Why is CRM already in the clouds, but BPM not quite yet?

Ian Gotts from Nimbus has recently posted an article here on Redux that talks about BPM and Cloud. A good read with a nice and crisp “Definitions” section that explains the term Cloud App in a way that I fully agree with.

For cloud solutions (including all aspects of BPM in the cloud) the sky should be the limit, but in reality there are concerns that I hear over and over again when speaking to companies about a solution like ARISalign:

* Our processes are our competitive differentiator and we want our data about them to be absolutely secure. No cloud solution can offer this kind of security

* We want to own operational control over systems that support our business

It seems to be pretty difficult to even start exploring cloud alternatives when these two items are brought up. I would think that customer data is considered sensitive information as well. Nevertheless many companies are willing to use Salesforce.com and something must have caused this mind-shift towards putting your customer data into the cloud.

What do you think were the main drivers for companies starting to feel that it is “OK” to put their customer data in the cloud?

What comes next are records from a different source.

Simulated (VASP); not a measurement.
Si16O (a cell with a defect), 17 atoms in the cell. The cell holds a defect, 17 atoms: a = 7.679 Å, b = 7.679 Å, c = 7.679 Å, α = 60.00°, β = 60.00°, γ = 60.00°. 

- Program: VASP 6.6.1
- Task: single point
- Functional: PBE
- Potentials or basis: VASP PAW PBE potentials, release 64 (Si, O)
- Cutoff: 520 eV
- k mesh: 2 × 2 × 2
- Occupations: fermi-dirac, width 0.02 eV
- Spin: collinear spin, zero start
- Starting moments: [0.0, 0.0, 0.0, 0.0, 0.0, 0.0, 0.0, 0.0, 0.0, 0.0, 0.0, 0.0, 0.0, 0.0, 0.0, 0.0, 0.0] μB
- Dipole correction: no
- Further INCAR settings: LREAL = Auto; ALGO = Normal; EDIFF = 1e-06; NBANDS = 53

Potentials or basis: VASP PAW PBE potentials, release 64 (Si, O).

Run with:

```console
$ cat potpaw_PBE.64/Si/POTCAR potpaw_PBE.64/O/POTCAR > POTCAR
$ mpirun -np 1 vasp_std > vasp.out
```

Looking at the cloud benefits that are typically being discussed (cost reduction, greater flexibility, IT shift from maintenance to innovation, etc.) I am looking for the one piece that contributed mostly to the success of CRM in the cloud. Maybe the same driver will move BPM to the clouds as well?


One response to “Why is CRM already in the clouds, but BPM not quite yet?

  1. Perhaps one of the reasons that Salesforce.com took off with cloud-based customer data was because early on it was viewed primarily as a sales support tool as supposed to a current-customer-support tool.